Bombay: Halis: Generally found in the Surat district of Gujarat, the Halis are drawn from the five communities, i.e., Dublas, Talavias, Naikas, Dhodias and Ghodras—the bulk of the Hali population, however, being Dublas. The total number of Halis has been estimated as 20% of the agricultural population of the district.
The Hali system is a form of agrestic serfdom most frequently originating in paltry loans taken for payment of bride’s price and other expenses enjoined by backward social customs. Under it the Hali and to some extent the members of his family bind themselves practically for life to serve a master, called locally the Dhaniama. Theoretically, the Hali can free himself by paying off the debt, but actually due to illiteracy of the Hali and the machinations of the Dhaniama, payment of debts is a rare phenomenon. Rarer still is any case of desertion, though the contract between the Dhaniama and the Hali is not legally valid. Such is the class solidarity of the Dhaniamas that a Hali who has deserted one Dhaniama would never be employed by another. While enquiring in Tanjaore district, Mayavaram taluka of Madras about the Panneyals, we found the same unity among the masters making any change of master unless permitted by the master himself almost impossible for the Panneyals.

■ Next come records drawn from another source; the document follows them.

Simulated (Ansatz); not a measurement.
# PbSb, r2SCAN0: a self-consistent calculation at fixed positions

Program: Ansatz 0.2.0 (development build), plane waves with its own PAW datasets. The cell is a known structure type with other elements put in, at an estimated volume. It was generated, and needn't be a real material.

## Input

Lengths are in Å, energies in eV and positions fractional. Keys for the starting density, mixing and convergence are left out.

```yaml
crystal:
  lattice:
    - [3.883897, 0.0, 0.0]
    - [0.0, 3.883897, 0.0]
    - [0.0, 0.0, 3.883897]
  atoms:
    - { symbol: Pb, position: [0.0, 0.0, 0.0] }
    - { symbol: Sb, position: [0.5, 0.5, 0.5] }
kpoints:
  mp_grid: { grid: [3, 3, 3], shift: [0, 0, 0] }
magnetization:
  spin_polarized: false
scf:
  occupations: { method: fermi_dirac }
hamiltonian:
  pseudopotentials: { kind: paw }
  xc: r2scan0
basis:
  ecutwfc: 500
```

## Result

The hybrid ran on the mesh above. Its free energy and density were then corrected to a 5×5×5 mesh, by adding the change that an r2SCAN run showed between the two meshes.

Besides, the Dhaniamas, belonging to the higher castes have sedulously developed a deep rooted feeling among the Halis that running away from the master is a great sin for which God will punish the Hali’s descendants. We actually asked a Hali if he would leave his master and come to Bombay for better wages and were told that it would be a sin for the Hali to leave his Dhaniama.
These Halis are sold like chattel along with land. Sometimes prices are paid separately for the Halis, sometimes not. We found in Mayavaram in Madras, Panneyals changing hands with land. In village Koiur, a few miles from Calicut, we examined a Karijathn (a sort of semi-serf), who reported the practice of letting out these semi-serfs by their masters during periods of unemployment.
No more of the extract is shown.